On 08/29/05 13:11, Christoph Hellwig wrote:
> On Fri, Aug 26, 2005 at 03:24:06PM -0400, Jeff Garzik wrote:
>
>>Luben Tuikov wrote:
>>
>>>Even simpler: the transport layer, calls SCSI Core, saying: "Hey here is
>>>a pointer to struct scsi_domain_device. If you want, you an send REPORT
>>>LUNS and other things to it."
>>
>>For the SG_IO ioctl, /dev/sg and request_queue usage, SCSI core must map
>>an address (currently HCIL) into a scsi_domain_device pointer. These
>>upper layer kernel elements rely on this "SCSI address", and rely on the
>>fact that SCSI core can route from a block device straight to a SCSI
>>LLD, using nothing more than this "SCSI address."
>
>
> What's a scsi_domain_device? Anyway, we don't need any HCIL tuple for
> all of the above. SG_IO is done on a blockdevice node, /dev/sg is done
> on a chardevice node. Each of them are attached to a request_queue that's
> known at the time their ->probe routine is setup - no need for HCIL here
> _at all_. There's actually only few userland interfaces that use HCIL
> addressing: the scanning through /sys/.../scan (or the old /proc/scsi/scsi
> variant), using WWNs for FC and SAS here would be much nicer, but there's
WWNs *must not* be visible _at_all_ to anyone above the SAS layer, in the
kernel. That is, the transport addressing method *must not* be visible to
SCSI Core or anyone above it, in the kernel.
Else you'll end up with another "HCIL"... (if you get the irony).

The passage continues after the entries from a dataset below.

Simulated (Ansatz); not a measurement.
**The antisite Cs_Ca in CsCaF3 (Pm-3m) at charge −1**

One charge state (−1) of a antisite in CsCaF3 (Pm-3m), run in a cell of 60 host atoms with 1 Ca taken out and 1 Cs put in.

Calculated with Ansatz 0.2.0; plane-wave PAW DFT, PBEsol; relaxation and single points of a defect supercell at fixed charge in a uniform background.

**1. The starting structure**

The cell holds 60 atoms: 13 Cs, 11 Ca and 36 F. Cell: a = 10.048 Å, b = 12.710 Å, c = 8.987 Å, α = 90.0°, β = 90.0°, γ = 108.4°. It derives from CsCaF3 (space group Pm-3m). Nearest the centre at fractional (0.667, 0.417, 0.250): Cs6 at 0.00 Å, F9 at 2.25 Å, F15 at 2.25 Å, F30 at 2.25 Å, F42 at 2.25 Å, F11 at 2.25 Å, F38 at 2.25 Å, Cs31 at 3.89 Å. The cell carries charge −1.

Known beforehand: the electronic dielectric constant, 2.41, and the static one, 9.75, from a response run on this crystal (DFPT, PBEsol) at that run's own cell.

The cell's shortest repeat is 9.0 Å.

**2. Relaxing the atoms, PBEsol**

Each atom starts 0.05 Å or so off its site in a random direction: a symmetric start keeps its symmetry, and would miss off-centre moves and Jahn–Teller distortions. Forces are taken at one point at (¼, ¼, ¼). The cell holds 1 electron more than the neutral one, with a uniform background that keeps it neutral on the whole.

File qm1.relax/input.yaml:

> a huge backwards-compatiblity issue - we'll probably have to support the
> old variant forever. Besides that there's probably only SCSI_IOCTL_GET_IDLUN,
If there's no userspace dependency, the kernel can do anything it wants.
Since HCIL is SCSI Core crud, let SCSI Core invent HCIL tuples and support them.
Luben
> which is superceeded by sysfs but probably still has tons of users in
> hardware probing, managment utilities and all kinds of userland.